I wish I was the kind of person who would thrive in that environment because it sounds nice, but I’m not wired that way.

2 comments

I'm a large tech company employee, and I use "Not my job" sometimes because it means that I believe that the issue could be handled more effectively by someone else, or that I should not be the one to address the issue for political reasons. So it's less of a "not my job" and leave it at that, but more like "not my job, but Jane over on that other team is closer to that code and has a better understanding of what's going on."
I was speaking more of different departments giving the run around pointing to each other in a circle and saying "not my job". The problem I see here as that there are many things that need to be done and rarely is the coverage of "job descriptions" 100%.
Rant: I've worked with a few where a simple "not my job" is actually an improvement. I've had "not my job, you figure it out" when asking for assistance from others, which is weirdly worse.

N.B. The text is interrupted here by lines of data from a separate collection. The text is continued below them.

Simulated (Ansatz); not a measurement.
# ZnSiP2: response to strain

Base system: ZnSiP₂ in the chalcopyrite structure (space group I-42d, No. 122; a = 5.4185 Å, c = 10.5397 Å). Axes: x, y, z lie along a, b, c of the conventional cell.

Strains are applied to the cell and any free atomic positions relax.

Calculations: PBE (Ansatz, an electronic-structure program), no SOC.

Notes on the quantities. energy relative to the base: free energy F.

"When I pass X in, I'm not getting anything back - no error, I can't see the logs. Can you assist?"

"Not my job - you figure it out. We can't be expected to know how everything works."

"Yes but... this is literally something your team wrote in the last 3 weeks to support the larger project we're all on, and I was told to make my code work with yours. Have you ever tested taking input? If so, what am I supposed to pass in to your system?"

"Not my job - we're not here to babysit you - go read the code."

Later... someone else...

"Why are you spending all the time trying to trace through this code? You just have to ask. You have to learn to talk to people."

I sent over screenshots of the previous 'conversation' and got nothing back.

Thankfully this doesn't happen very often, but I'd realized that this org had segmented some teams so poorly, and put such deadlines on, that the culture of half the teams was "do minimal work and throw it over to someone else". It was more confusing because I interacted between a few internal teams, and some teams literally did not believe other people behaved this way. Even with written evidence, the problem was always assumed to be "oh, you're just not asking the correct way".